ANSYS weld fatigue model
EGB316 / Design of Machine Elements

Weld Fatigue Design Audit

Kalan Ferguson / Semester 1, 2026 / Individual
Material
C300 Steel
Fatigue FoS
6.33 (hand) / 2.86 (FEA)
Yield FoS
14.46
Tools
ANSYS / SolidWorks

Overview

A complete fatigue design audit of the fillet-welded leaf spring rear hanger bracket on a 750 kg ATM single-axle box trailer. The analysis proceeds through functional load path identification, weld group stress calculation across five loading conditions, Modified Goodman infinite-life verification, and ANSYS FEA validation with a full mesh convergence and boundary condition sensitivity study. Both methods confirm infinite fatigue life; their discrepancy is quantified and explained through three identified stress contributors.

Leaf spring hanger bracket isometric view
Rear leaf spring hanger bracket: fillet weld to 50x50x3mm RHS chassis rail
Leaf spring hanger bracket rear view
Rear view showing fillet weld profile and RHS rail interface

Functional analysis

The box trailer uses a conventional single-axle leaf spring system with U-bolts constraining the leaves. The rear shackle connects the spring eye to the hanger bracket via a 65mm rigid link, with a pin-to-weld-centroid distance of 100mm. This 100mm lever arm is the critical force multiplier generating bending moments on the weld group.
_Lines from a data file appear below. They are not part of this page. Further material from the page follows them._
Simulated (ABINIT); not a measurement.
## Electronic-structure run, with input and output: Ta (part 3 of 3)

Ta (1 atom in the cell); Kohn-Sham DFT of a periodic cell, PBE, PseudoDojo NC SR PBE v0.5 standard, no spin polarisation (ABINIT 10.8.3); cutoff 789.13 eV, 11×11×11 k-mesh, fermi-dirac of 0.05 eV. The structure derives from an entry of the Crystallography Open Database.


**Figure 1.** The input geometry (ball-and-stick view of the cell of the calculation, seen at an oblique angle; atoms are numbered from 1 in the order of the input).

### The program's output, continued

A comparative lever arm analysis was performed to identify the critical hanger. The front hanger is fixed directly to the chassis rail with a lever arm of approximately 30mm. During braking, the front hanger absorbs 100% of longitudinal forces; the rear shackle swings freely and cannot transmit them. However, the rear hanger's 100mm lever arm multiplies dynamic thrust from leaf spring compression into bending moments more than 3x higher than the front hanger under equivalent loading. The rear hanger is therefore the governing fatigue case.

Leaf spring hanger system
Rear leaf spring hanger bracket in the physical trailer suspension system

The spring compression geometry was also analysed. The leaf spring arc length of 800mm vs chord length of 690mm means full flattening would require 110mm of horizontal displacement. The rear shackle can only accommodate 65mm, so full flattening is geometrically impossible. This confirms that further spring compression progressively stiffens the shackle, making bending moment transfer to the weld group unavoidable. Conservative shackle angles of 15 degrees for the 2g dynamic case and 20 degrees for the 3g pothole were applied to derive horizontal force components for each load case.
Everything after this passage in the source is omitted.